Nicolas Cage, the 60-year-old actor known for his eclectic roles and intense performances, has recently voiced his profound concerns about the implications of artificial intelligence (AI) on his likeness, especially after his death. In a candid interview with The New Yorker, Cage expressed his fears about the potential misuse of his digital image, revealing that he was scheduled to undergo a scan for a show and a movie he was working on.
“Well, they have to put me in a computer and match my eye color and change — I don’t know. They’re just going to steal my body and do whatever they want with it via digital AI,” Cage told The New Yorker. “God, I hope not AI. I’m terrified of that. I’ve been very vocal about it.”
Cage’s discomfort with the direction of creative industries is palpable. He questions the future of artistic truth in a world increasingly dominated by AI. “And it makes me wonder, you know, where will the truth of the artists end up? Is it going to be replaced? Is it going to be transmogrified? Where’s the heartbeat going to be?” Cage pondered. His concerns extend beyond his lifetime, as he worries about studios having control over his likeness even after his death. “I mean, what are you going to do with my body and my face when I’m dead? I don’t want you to do anything with it!” he exclaimed.
Cage’s apprehensions are not unfounded. He has experienced firsthand the manipulation of his likeness in films. In November 2023, he told Yahoo Entertainment that his Superman cameo in “The Flash” was altered from what he had originally filmed. “First and foremost, I was on set,” Cage said. “What I was supposed to do was literally just be standing in an alternate dimension, if you will, and witnessing the destruction of the universe.” However, the final movie depicted him fighting a giant spider, a scene he did not film. While he doesn’t believe AI was involved in this instance, he reiterated his stance on AI: “AI is a nightmare to me. It’s inhumane. You can’t get more inhumane than artificial intelligence.”
The use of AI in Hollywood has been a hotly debated topic, particularly during the 2023 SAG-AFTRA strike, which lasted 118 days. Cage is not alone in his concerns. In September 2023, Sean Penn made headlines by arguing that studio executives who want to create AI versions of him should be willing to let him do the same to their daughters. “So you want my scans and voice data and all that. OK, here’s what I think is fair: I want your daughter’s, because I want to create a virtual replica of her and invite my friends over to do whatever we want in a virtual party right now. Would you please look at the camera and tell me you think that’s cool?” Penn provocatively stated.

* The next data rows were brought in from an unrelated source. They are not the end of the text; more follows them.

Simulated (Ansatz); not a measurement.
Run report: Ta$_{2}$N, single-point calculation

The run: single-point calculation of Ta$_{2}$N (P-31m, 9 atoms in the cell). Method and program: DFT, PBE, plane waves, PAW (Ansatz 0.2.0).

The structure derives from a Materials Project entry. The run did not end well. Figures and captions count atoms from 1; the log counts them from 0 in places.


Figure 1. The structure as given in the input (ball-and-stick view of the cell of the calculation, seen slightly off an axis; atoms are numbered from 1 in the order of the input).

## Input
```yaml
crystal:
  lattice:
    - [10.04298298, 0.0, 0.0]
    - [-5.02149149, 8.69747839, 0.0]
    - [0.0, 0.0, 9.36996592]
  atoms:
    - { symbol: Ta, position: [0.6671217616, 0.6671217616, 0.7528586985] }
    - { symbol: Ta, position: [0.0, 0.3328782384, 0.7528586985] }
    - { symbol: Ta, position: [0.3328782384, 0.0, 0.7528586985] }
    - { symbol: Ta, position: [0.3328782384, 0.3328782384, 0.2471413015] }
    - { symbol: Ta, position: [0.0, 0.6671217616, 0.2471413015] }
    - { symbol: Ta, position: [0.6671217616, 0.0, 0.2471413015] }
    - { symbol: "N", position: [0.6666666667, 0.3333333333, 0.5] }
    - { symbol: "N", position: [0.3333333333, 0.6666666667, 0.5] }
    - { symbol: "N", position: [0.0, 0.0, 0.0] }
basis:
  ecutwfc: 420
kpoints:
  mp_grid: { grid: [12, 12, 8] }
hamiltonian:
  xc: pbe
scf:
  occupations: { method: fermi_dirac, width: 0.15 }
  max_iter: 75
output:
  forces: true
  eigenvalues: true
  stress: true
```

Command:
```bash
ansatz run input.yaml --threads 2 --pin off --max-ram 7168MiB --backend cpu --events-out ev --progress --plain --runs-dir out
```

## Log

The anxiety over AI extends beyond the acting industry. A 2023 Goldman Sachs report found that generative AI could lead to “significant disruption” in the labor market, potentially affecting around 300 million full-time jobs globally. White-collar workers, particularly in the US legal and administrative sectors, are most likely to be impacted by new AI tools.
The technology has pushed negotiations into uncharted territory, with the language used often sounding either utopian or dystopian, depending on one’s perspective. As the technology to create without creators emerges, star actors fear losing control of their lucrative likenesses, while unknown actors fear being replaced altogether. Writers worry about having to share or lose credit to machines.
The proposed contracts that led to both strikes last only three years. Even at the rapid pace at which AI is advancing, widespread displacement of writers or actors within that time frame seems unlikely. However, unions and employers know that ground given on an issue in one contract can be hard to reclaim in the next.
Emerging versions of AI have already infiltrated nearly every part of filmmaking. They have been used to de-age actors like Harrison Ford in the latest “Indiana Jones” film and Mark Hamill in “The Mandalorian,” to generate abstracted animated images of Samuel L. Jackson and several aliens in the intro to “Secret Invasion” on Disney+, and to provide recommendations on Netflix.
All sides in the strikes acknowledge that broader use of the technology is inevitable. That’s why they are looking now to establish legal and creative control. Actor and writer Johnathan McClain likened the battle to fights over automation in other industries, suggesting it foretells many more to come as technology improves. “It’s easy to marginalize what we do because it’s entertainment,” McClain said on the picket lines outside Warner Bros. Studios. “And I get it. But I feel on some level we are, as far as this tech conversation is concerned, a little bit of a canary in a coal mine. This is an important moment and we’ve got to really make a decisive stand.”
AI discussions between the Screen Actors Guild–American Federation of Television and Radio Artists (SAG-AFTRA) and the Alliance of Motion Picture and Television Producers (AMPTP) went from a theoretical framework to a bitter battle that spilled into the public when the strike broke out on July 13. SAG-AFTRA released a characterization of the studios’ AI position that was widely shared by outraged actors on social media. The union claimed that studios wanted to scan a background performer’s image, pay them for a half-day’s labor, and then use their likeness for any purpose forever without their consent. They also wanted to make changes to principal performers’ dialogue and create new scenes without informed consent, and use someone’s images, likenesses, and performances to train new generative AI systems without consent or compensation.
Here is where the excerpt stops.